In total, more than 200 lessors now manage/own almost 14,000 aircraft (jets/turboprops), flying with over 700 airlines, and hold firm orders for almost 2,500 additional aircraft. The smallest lessors manage only 1 or 2 aircraft; the largest now control portfolios of hundreds of aircraft, and in the case of GECAS and AerCap, well over 1,000 each.
Our chart shows net growth over the last 5 years in each lessor currently managing 100+ aircraft, listed top to bottom by portfolio size (nb. excludes Boeing in-house ‘lessor’, Boeing Capital). Excluding AerCap and GECAS which reduced their portfolios (fuelling growth in many smaller players), 5 year net growth among these other largest players has been 3,000+ aircraft (75%).
Several – in particular Avolon and DAE – have accelerated growth through M&A; more of that activity seems possible in 2021 onwards.
January 22, 2021
We are in a highly disrupted market, with airlines adapting accordingly
The arrival of a large batch of aircraft (especially widebodies) onto the market presents difficulties at the best of times, let alone in today’s market.
Norwegian’s leased fleet of 787s peaked at 22 (making them the 2nd largest lessee of 787s globally), but has started to return to lessors, and begun to find new homes.

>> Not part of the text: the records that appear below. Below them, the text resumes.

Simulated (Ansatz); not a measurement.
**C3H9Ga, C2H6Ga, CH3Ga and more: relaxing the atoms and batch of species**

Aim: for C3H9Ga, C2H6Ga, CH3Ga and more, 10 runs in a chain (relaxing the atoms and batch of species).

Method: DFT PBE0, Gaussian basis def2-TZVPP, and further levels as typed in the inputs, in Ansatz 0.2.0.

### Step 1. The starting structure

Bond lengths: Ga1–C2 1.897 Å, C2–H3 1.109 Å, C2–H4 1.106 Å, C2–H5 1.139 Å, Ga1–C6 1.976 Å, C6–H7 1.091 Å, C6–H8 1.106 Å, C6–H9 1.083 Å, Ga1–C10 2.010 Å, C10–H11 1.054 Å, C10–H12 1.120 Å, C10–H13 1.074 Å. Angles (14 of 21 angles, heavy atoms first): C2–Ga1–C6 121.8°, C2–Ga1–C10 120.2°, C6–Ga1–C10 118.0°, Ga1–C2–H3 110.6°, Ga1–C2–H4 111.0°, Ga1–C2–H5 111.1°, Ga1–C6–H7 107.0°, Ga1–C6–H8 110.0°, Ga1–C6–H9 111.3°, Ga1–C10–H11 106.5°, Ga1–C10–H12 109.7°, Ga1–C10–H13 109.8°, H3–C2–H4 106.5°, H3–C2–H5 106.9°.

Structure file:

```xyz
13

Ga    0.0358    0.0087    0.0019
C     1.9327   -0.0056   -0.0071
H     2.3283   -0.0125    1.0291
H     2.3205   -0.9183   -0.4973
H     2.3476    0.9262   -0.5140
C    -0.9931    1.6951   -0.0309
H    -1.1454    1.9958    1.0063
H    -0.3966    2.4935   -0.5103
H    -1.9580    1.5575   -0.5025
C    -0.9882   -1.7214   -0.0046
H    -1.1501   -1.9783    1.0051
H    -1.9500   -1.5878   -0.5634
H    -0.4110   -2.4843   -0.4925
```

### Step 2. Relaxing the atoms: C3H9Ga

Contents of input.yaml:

The global leased fleet of 787s is now almost 400 aircraft (40% of the fleet…up from 25% of the fleet 5 years ago), pointing clearly to the investability and popularity of the 787 as an asset. Our chart details airlines leasing 5 or more 787s; those leasing less being combined together.
As virtually all Norwegian’s leased 787s will be returning to three of the biggest lessors globally (AerCap, Avolon and BOC), the reach of those lessors will help mitigate the re-marketing challenge.
Over 50 of the 62 current 787 airline operators, lease at least some of their fleet. It’s possible though that, out of crisis, the opportunity for different operators to join that fold could in the near term be as favourable as ever.